Cellcom, Israel's biggest mobile communications operator, today reported netting NIS 153 million for the second quarter of 2002, up 5% from the corresponding quarter of last year.

Until the second quarter, Cellcom had been the only one of Israel's three mobile operators that made money. But rival Partner Communications (Nasdaq, TASE:PTNR, LSE:PCCD) also reported reaching the black in the second quarter.

Cellcom said its second-quarter revenues climbed 3% from the parallel to NIS 1.3 billion.

During the first half, Cellcom invested some NIS 300 million in its GSM/GRPS and TDMA networks. The company has the resources, and credit, to continue investing in both networks.

Cellcom's Ebitda (earnings before interest, taxes, depreciation and amortization) remained high at NIS 414 million, about a third of its revenues.

Cellcom's chief financial officer, Ytzhak Edelman, commented that at an Ebitda ratio of 1:4 to its debt, the company could meet all its commitments from its operating profits within a year and a half.

The company is exploiting only a small part of its potential financial leverage, which gives it a considerable edge, Edelman added. "This is the first quarter that the company's shareholders equity has exceeded NIS 2 billion and comprises 33% of the company's balance," he said.

He also noted austerity measures Cellcom had adopted during the second quarter, which were evident in its operating results. Management and general costs decreased by 18% from the previous quarter to NIS 153 million.

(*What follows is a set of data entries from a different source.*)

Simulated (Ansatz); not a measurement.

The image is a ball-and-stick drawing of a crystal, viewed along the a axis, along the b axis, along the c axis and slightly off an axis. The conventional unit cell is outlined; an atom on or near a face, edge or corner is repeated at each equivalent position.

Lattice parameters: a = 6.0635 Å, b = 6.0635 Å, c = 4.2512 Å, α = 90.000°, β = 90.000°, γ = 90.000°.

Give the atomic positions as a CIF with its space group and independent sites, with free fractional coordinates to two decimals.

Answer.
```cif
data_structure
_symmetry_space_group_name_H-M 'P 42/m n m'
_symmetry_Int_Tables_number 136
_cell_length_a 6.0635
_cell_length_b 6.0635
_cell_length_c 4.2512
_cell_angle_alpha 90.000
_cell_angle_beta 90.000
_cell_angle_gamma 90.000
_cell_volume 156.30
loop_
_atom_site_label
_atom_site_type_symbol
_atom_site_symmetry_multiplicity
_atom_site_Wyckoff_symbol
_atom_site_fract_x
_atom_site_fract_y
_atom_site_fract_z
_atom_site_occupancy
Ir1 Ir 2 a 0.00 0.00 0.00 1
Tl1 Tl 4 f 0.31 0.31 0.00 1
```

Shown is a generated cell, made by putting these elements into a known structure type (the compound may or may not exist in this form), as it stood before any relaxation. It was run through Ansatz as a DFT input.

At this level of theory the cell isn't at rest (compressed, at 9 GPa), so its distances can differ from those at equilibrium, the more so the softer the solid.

Sales and marketing expenses grew 5% from the prior quarter to NIS 188 million, mainly due to the aggressiveness of the competition in Israel's practically saturated cellular market.

Cellcom also presented financing income despite its debts to the banks, deriving mainly from the company's currency hedging positions.

During the second quarter Cellcom inaugurated its GSM/GPRS network, a key milestone for the company, as its president Jacob Perry noted. He said the company has 2.4 million active subscribers.